At 05:40 PM 3/3/00 -0700, you wrote:
>Original Poster: Terry Fritz <twftesla-at-uswest-dot-net>
>
>At 03:42 PM 03/03/2000 -0800, you wrote:
snip...
>
>Hi Jeff and All,
>
>In a reasonably designed (not all screwed up ;-)) coil, the various parts
>have been more or less impedance matched to each other (whether you know
>you did it or not ;-)).  The output arc impedance is matched to the
>secondary system impedance.  The secondary is matched to the primary, the
>primary is matched to the charging system....
>
>When you vary the current limiting, you are either raising or lowering the
>charging system's effective source impedance.  Since the secondary is
>basically a fixed effective impedance at a given voltage and output arc
>level, there is indeed a "best" current to supply.  Too little, and the
>system starves for power and tries to suck more current.  Too much and the
>gap just starts to cook off heat.  The impedance matching (almost SWR
>matching) and such really does apply here.  Problem is, the system is
>nonlinear and very complex so massive computer modeling is needed to figure
>out exactly where to set the dial.  That's why all of us in the "double E
>bunch" use MicroSim hour after hour and get big multiprocessor computers
>with so much RAM an eight digit calculator can't add it all up...  
>
>However, you "other guys" just turn the dial to the "sweet spot" to do the
>some thing.  Hmmmmmm ;-)))
>
>Cheers,
>
>	Terry
>	Genuine double E engineer

Terry

I'm not sure that the behaviour of the tank charging circuit is neccesarily
non-linear.

Something I've always wondered about is if one can consider an inductively
ballasted tank charging system to be a simple low-pass filter? e.g. if you
reflect the primary side L to the secondary side of the HV transformer and
consider it with the tank C, don't you just get a L-section type filter?
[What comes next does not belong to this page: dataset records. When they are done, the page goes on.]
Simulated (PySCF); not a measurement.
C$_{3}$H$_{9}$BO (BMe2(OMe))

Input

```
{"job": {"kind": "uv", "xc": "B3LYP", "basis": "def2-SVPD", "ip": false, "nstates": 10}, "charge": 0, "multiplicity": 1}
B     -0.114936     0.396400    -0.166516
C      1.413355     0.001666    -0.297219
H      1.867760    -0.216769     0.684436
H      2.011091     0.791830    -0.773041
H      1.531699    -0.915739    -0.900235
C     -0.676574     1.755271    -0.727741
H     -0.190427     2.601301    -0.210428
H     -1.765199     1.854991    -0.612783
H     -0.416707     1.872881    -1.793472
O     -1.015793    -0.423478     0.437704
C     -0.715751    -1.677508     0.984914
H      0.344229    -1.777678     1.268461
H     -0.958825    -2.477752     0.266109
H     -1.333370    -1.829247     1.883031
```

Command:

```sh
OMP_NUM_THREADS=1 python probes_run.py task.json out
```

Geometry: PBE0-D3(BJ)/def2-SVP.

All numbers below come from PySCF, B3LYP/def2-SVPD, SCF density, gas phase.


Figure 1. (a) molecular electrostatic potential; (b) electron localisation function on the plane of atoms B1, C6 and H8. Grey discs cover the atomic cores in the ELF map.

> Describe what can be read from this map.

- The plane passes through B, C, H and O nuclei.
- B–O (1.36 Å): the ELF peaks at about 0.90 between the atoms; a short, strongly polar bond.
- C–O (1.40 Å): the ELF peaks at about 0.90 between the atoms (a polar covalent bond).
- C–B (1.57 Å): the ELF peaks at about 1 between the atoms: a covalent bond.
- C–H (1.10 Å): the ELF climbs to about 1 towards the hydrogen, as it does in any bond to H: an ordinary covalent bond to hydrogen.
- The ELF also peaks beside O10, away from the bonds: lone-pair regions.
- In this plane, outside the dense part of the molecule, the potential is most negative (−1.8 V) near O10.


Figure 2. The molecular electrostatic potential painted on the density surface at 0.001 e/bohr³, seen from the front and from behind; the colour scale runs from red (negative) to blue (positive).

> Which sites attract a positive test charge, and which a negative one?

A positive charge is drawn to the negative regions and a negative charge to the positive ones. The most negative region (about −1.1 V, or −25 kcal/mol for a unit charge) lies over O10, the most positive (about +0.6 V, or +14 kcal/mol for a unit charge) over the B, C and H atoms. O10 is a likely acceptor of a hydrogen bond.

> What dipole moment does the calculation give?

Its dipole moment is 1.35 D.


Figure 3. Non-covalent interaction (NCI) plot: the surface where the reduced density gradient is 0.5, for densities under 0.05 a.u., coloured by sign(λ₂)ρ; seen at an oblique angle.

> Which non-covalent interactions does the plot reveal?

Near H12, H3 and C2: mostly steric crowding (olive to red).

If this idea is correct, then the charging circuit will have a linear
response over the region we are interested in. When the inductance is lower
than a critical value, the current will only flow in short pulses and the
total power entering the tank will be small. Clearly the behaviour will be
non-linear in this region. But when the critical inductance is exceeded,
the flywheel effect of the inductance will cause the current to flow
continuously and the output voltage will only change slightly with changes
in the load resistance. Assuming the impedance matching point is greater
than the critical inductance, then predicting the filtering action under
this condition is straightforward.

Alternatively, since we are feeding linear components from a linear source,
shouldn't we expect to get a linear response?